Reputation: 205
I have two classes Structure and Fragment that represent chemical structures. If I compare two instances of the same class, the comparison should behave normally, but if I compare a structure with a fragment the comparison should be based on a string attribute that uniquely identify the chemical structure.
Unfortunately, in my attempt the run time increases dramatically (operations with sets and dictionaries).
class Structure:
def __eq__(self, other):
if isinstance(other, Structure):
return self is other
else:
return self.cansmiles is other.cansmiles_unstarred
def __hash__(self):
return hash(self.cansmiles)
Fragment eq and hash are implemented with the same logic.
The "cansmiles" string can be pretty long (usually 25, up to 100), I tried to slice it without luck.

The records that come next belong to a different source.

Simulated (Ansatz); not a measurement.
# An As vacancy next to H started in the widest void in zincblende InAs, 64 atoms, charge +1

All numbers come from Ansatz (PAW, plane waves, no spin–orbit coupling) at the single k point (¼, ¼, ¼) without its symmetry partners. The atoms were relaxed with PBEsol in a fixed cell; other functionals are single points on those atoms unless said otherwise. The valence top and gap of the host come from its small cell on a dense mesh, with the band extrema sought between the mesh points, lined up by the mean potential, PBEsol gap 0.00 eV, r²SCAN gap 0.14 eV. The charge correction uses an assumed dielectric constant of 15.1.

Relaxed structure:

Questions are: what is so magic in built in hash and eq to be so efficient? Is there a way to override them efficiently? Any suggestions?
UPDATE: Can I avoid computing the hash value every time __hash__
is called?
Upvotes: 0
Views: 825
Reputation: 6632
Like mentioned in the comments, you have a bigger problem: Your code has bugs. While is
might be slightly faster, it also does the wrong thing.
While some quick tests might lead you to believe it works - due to Python optimizing some simple cases - these examples show that it doesn't work in general:
def f():
return 'not always identical!'
a = 'not always identical!'
b = f()
# Will print: True False -- that is, the strings are equal, but not the same string object
print(a == b, a is b)
x = 'a'
a = x*2
b = 'aa'
# Will print: True False -- that is, the strings are equal, but not the same string object
print(a == b, a is b)
As for your __eq__()
implementation, it'll break if you try to compare anything other than Structure
s and Fragment
s (since other objects will probably not have cansmiles
/cansmiles_unstarred
attributes, giving an AttributeError
- or if they do, the code will do the wrong thing, since you probably don't want to compare equal to an random unknown object).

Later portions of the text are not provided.